Parameter shifts for nonautonomous systems in low dimension: Bifurcation- and Rate-induced tipping

TL;DR

This paper investigates how non-autonomous systems in low dimensions experience irreversible tipping due to parameter shifts, analyzing bifurcation diagrams and stable paths to predict rate-induced tipping phenomena.

Contribution

It introduces a framework linking bifurcation analysis of autonomous systems to tipping behavior in non-autonomous systems, including criteria for irreversible rate-induced tipping.

Findings

Unique local pullback point attractors correspond to stable equilibria.

Small rate parameter shifts allow tracking of stable equilibrium branches.

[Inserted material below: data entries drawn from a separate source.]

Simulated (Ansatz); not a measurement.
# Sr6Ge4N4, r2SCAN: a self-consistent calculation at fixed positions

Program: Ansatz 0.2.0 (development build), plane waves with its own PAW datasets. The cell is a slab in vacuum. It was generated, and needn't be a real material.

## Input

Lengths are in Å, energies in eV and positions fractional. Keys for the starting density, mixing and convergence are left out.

Larger rates can cause irreversible tipping, with criteria established for one-dimensional systems.

Abstract

We discuss the nonlinear phenomena of irreversible tipping for non-autonomous systems where time-varying inputs correspond to a smooth "parameter shift" from one asymptotic value to another. We express tipping in terms of pullback attraction and present some results on how nontrivial dynamics for non-autonomous systems can be deduced from analysis of the bifurcation diagram for an associated autonomous system where parameters are fixed. In particular, we show that there is a unique local pullback point attractor associated with each linearly stable equilibrium for the past limit. If there is a smooth stable branch of equilibria over the range of values of the parameter shift, the pullback attractor will remain close to (track) this branch for small enough rates, though larger rates may lead to rate-induced tipping. More generally, we show that one can track certain stable paths that go along several stable branches by pseudo-orbits of the system, for small enough rates. For these local pullback point attractors, we define notions of bifurcation-induced and irreversible rate-induced tipping of the non-autonomous system. In one-dimension, we give a number of sufficient conditions for the presence or absence of rate-induced tipping, and we discuss some applications of our results to give criteria for irreversible rate-induced tipping in a conceptual climate model example.